In 2019, we expect a total of 34,000 permits, continuing the upward trend we have seen since the end of the recession. We believe that solid job and income growth and relatively low mortgage rates should allow the Metro Phoenix housing market and the economy, more generally, to continue to expand faster than the national average.
Reflecting the steady improvement in economic conditions, APS' retail customer base grew 2% in the fourth quarter of 2018 and 1.7% for the entire year. We expect that this growth rate will continue to accelerate in response to the economic growth trends I just discussed.
Importantly, the long-term fundamentals supporting future population, job growth and economic development in Arizona appear to be in place, and we believe Phoenix should remain one of the country's fastest-growing large metropolitan areas.
Switching to our financing activity. On December 21, Pinnacle West entered into a $150 million term loan facility that matures in December 2020. The proceeds were used for general corporate purposes. In 2019, we expect to issue up to $950 million of long-term debt at APS. Overall, liquidity remains strong. At the end of the fourth quarter, Pinnacle West had $76 million in short-term debt outstanding and APS had no short-term borrowings outstanding.
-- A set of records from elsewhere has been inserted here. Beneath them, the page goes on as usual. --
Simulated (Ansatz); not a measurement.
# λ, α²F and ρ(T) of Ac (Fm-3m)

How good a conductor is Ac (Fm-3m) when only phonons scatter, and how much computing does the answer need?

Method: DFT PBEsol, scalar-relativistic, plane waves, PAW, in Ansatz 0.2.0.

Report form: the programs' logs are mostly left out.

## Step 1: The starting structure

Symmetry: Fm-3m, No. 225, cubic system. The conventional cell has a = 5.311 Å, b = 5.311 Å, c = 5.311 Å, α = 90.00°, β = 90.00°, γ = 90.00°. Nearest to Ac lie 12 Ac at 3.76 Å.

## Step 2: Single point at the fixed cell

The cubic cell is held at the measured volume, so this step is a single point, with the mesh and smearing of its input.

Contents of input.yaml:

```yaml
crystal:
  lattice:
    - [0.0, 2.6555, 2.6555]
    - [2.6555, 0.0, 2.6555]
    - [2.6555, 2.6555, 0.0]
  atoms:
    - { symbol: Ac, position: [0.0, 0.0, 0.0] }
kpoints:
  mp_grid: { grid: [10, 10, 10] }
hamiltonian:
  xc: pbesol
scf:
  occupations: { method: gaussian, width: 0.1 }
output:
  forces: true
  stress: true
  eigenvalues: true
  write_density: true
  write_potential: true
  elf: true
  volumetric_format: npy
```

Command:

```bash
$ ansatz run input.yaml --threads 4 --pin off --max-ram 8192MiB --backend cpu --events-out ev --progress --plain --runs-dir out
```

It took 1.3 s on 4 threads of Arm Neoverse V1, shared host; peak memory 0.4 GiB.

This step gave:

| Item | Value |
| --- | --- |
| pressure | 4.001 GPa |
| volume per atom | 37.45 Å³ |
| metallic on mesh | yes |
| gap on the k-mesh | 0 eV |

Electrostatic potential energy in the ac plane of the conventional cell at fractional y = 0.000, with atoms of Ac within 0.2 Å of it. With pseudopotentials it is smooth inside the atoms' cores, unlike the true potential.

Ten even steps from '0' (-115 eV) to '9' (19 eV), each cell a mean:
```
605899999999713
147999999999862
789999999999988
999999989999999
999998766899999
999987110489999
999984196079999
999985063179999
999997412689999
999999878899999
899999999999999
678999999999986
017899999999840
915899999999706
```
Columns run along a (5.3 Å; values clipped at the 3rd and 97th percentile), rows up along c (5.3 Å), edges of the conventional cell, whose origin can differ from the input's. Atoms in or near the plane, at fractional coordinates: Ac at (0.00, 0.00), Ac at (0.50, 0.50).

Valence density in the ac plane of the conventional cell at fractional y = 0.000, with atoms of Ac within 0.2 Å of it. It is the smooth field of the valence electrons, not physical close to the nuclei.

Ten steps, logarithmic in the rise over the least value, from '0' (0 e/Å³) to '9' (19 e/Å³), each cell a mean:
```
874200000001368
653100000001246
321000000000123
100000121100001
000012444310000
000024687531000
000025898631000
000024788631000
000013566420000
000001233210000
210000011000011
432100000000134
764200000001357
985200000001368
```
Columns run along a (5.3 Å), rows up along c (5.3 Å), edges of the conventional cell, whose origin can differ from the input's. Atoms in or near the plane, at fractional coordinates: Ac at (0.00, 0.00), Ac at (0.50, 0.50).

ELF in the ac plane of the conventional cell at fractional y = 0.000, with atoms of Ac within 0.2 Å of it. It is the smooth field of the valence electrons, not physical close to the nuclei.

A quick note on pension. The funded status of our pension remains healthy at 90% as of year-end 2018. This was largely due to the continued success of our liability-driven investment strategy, which has helped mitigate risk to our benefit plan funded status.
Turning to our earnings guidance and financial outlook. As shown on Slide 7, we expect Pinnacle West consolidated earnings for 2019 to be in the range of $4.75 to $4.95 per share. A complete list of key factors and assumptions underlying our 2019 guidance is in the appendix to our slides. We have extended our capital expenditures and rate base forecast through 2021 on Slides 8 and 9. We anticipate APS' capital investment to be around $1.5 billion in 2021, driven by investments in clean energy, infrastructure to support our customer growth and grid modernization.
In closing, 2018 was another great year for Pinnacle West. We delivered earnings at the top of our guidance range and increased our dividend for the seventh straight year. 2019 is off to a great start with the announcement of 950 megawatts of additional clean technology and growth in the West Valley. Our growth in clean energy investments are just a couple of examples supporting our long-term rate base growth outlook of 6% to 7%. This concludes our prepared remarks. I'll now turn the call back over to the operator for questions.
Operator
(Operator Instructions) We'll go first to Ali Agha with SunTrust.
Ali Agha - MD
First question on this -- the Four Corners step increase. I thought originally that was to have happened by the beginning of the year. Any reason for the delay in that? And does that in any way impact your '19 guidance depending on when that does actually take place?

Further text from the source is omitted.